You are viewing a plain text version of this content. The canonical link for it is here.
Posted to dev@calcite.apache.org by Vladimir Sitnikov <si...@gmail.com> on 2019/12/28 22:05:22 UTC

Concurrent execution of tests methods

Hi,

I've filed a PR to activate concurrent test execution by default:
https://github.com/apache/calcite/pull/1702

It results in concurrent execution of both methods and classes.
Note: it was something that was present in Maven, and now it will be there
in Gradle as well.

It looks to work on my machine (which is 1s4c8t), however, it might be
there are still concurrency issues left.

I noticed two major issues:
1)
https://github.com/apache/calcite/commit/d32ee5c320938b5c34ce09df2276c9570c27a301#diff-2b9a6c719e7c1c69c76dccbbc1654ae8R2593
That commit added Hook.REL_BUILDER_SIMPLIFY.add(Hook.propertyJ(false))
which was basically a global hook, so
that test induced other test failures.

2) [CALCITE-3285] EnumerableMergeJoin should support non-equi join
conditions
https://github.com/apache/calcite/commit/a0931b784c60683eb6845b3087d79f33160fc868#diff-d746ae553342ceeb0806df4a03e1e51eR44
It added a static field to EnumerableConvention which induced failures in
concurrent execution.
I've reworked CALCITE-3285 (see PR 1702), and hopefully, it would work
better.

In the meantime please feel free to try concurrent execution and let me
know how that works.

Vladimir

Re: Concurrent execution of tests methods

Posted by Vladimir Sitnikov <si...@gmail.com>.
It turned out to be more complicated than I thought.

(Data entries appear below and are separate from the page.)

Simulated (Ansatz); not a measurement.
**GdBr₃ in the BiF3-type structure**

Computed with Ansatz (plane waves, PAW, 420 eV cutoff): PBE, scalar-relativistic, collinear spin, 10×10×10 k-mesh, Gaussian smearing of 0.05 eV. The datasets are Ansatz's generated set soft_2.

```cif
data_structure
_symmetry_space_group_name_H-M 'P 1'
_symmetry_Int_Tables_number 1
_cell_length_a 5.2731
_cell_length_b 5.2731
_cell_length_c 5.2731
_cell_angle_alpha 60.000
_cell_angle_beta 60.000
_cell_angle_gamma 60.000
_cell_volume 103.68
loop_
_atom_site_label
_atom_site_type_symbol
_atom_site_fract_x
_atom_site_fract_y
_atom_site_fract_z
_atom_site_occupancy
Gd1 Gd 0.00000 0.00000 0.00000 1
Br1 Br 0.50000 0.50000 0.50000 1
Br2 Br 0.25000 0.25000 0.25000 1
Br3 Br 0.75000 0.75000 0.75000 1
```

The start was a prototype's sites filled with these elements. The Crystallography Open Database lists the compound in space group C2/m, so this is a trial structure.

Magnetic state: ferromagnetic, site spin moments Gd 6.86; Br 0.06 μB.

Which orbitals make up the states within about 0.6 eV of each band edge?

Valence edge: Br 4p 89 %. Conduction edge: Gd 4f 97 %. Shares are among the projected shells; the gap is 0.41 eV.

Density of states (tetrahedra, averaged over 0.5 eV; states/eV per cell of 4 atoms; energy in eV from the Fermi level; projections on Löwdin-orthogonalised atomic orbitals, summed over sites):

The fix of EnumerableMergeJoin uncovered a well-known infinite planning
time issue https://issues.apache.org/jira/browse/CALCITE-2223

The thing is previously the rule did not even try to sort its inputs, thus
it was producing value only for the case when
the inputs **happen to be** sorted.

I thought it would make sense to consider plans like MergeJoin(Sort(..),
Sort(..)) as well, so I altered the rule
so it creates Sort nodes in case the input is not sorted.

So far so good, however, a trivial case like JdbcTest#testJoinManyWay
degrades significantly because now it has much more
nodes to explore.

In current master, testJoinManyWay completes in 7 seconds (see
https://travis-ci.org/apache/calcite/jobs/630585211#L1624 )

However, the test does not complete if I activate MergeJoin rule.
I did try to fix that, and I have a couple of commits to make it a bit more
stable (see commits in https://github.com/apache/calcite/pull/1702)

Basically
1) I ensure RexNodes are canonicalized at construction time (e.g. "=($1,
$0)" is always created as "=($0, $1)")
^^ This seems to produce lots of test failures, however, it would make test
output more stable which is good.
2) I add a couple of call.rel(0).getConvention() ==
call.rel(1).getConvention(); checks to rules
like FilterProjectTransposeRule.

The net result is testJoinManyWay takes 140 seconds on my machine. It is
not perfect, but at least it manages to complete for 6 joins.

An alternative option is to have **two** (or three) flavours of
MergeJoinRule:
A) A rule that just reuses sorted inputs if there are any (less sort nodes
=> less planning space => faster planning)
B) A rule that tries adding Sort nodes (more sort nodes => longer planning,
but it might happen to produce creative plans)
C) A rule that tries adding Sort node only in case one of its inputs is
already sorted appropriately (a mix between A and B)

Any thoughts?

Vladimir